Tuesday, February 2, 2010

Public employees' immunity limited

Public employees' immunity limited
Friday, January 29, 2010 3:11 AM
By Randy Ludlow

THE COLUMBUS DISPATCH
Public employees who act recklessly are not protected by their employers' cloak of immunity and can be sued personally for damages, the Ohio Supreme Court ruled yesterday.

A lawyer who regularly defends local governments said he fears that the ruling will prompt a flurry of lawsuits against public employees.

The ruling ended appeals in a wrongful-death lawsuit in which the estate of a woman killed in a 2003 crash with a drunken driver sued two Circleville police officers and a dispatcher, accusing them of reckless conduct.

Attorneys for the police employees had argued that they could not be sued because a 1988 Ohio Supreme Court ruling, based on events that occurred in 1981, largely shielded public employees from personal liability.

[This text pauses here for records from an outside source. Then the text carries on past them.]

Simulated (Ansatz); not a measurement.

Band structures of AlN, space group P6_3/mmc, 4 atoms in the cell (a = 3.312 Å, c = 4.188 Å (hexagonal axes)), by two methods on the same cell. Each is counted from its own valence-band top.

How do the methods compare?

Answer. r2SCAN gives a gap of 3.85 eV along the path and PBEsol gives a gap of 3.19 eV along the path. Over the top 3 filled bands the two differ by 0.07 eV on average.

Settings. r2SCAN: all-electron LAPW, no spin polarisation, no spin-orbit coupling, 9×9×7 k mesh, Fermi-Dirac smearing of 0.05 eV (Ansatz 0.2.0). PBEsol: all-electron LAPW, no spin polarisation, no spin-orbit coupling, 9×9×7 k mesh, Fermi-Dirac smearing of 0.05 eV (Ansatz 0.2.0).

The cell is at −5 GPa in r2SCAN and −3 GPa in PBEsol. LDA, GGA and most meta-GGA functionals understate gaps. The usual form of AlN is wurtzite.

However, the justices found that state lawmakers ended that blanket protection in 1985 by passing a law granting immunity from lawsuits to government entities and their employees, except those who act maliciously or recklessly. Yesterday's decision was the first to block reliance on the 1988 ruling.

"If the Supreme Court held otherwise, it truly would have immunized public employees from reckless and wanton misconduct. It's obviously an important decision," said Rex Elliott, the Columbus lawyer who filed the suit against the Circleville officers.

Although Circleville cannot be sued directly, the city would be on the hook for damages if jurors found that its employees' conduct was reckless, Elliott said.

Organizations representing Ohio police, county commissioners, school boards, townships, children services, mental health, and job and family services employees all had asked the court to rule in favor of the Circleville officers.

"Employees are going to be subject to a lot more lawsuits any time someone believes they have not done everything they could to protect the public," said Mark Landes, the Columbus lawyer representing most of the groups.

"I don't think the taxpayers believe that every time someone is hurt, that the public's coffers should be open to them. This opens the coffers wider than they were yesterday. It gets to be a failure-to-protect-the-world kind of claim."

The attorneys for the Circleville employees declined to comment on the court's ruling.

The Circleville lawsuit says that, after 57-year-old Cornelius Copley was arrested on a drunken-driving charge on July 4, 2003, police returned his car despite knowing they were required to impound it. Police also knew that the five-time DUI offender's driver's license was suspended, the suit says.

On July 6, 2003, Copley was driving drunk the wrong way on Rt. 23 in Ross County when his car collided head-on with a car driven by Jill Graves, 23, of Chillicothe. Both Copley, of Circleville, and Graves died in the crash.

The justices' 6-1 opinion upheld appellate and trial court rulings, clearing the way for the lawsuit to go to trial in Pickaway County Common Pleas Court more than six years after it was filed.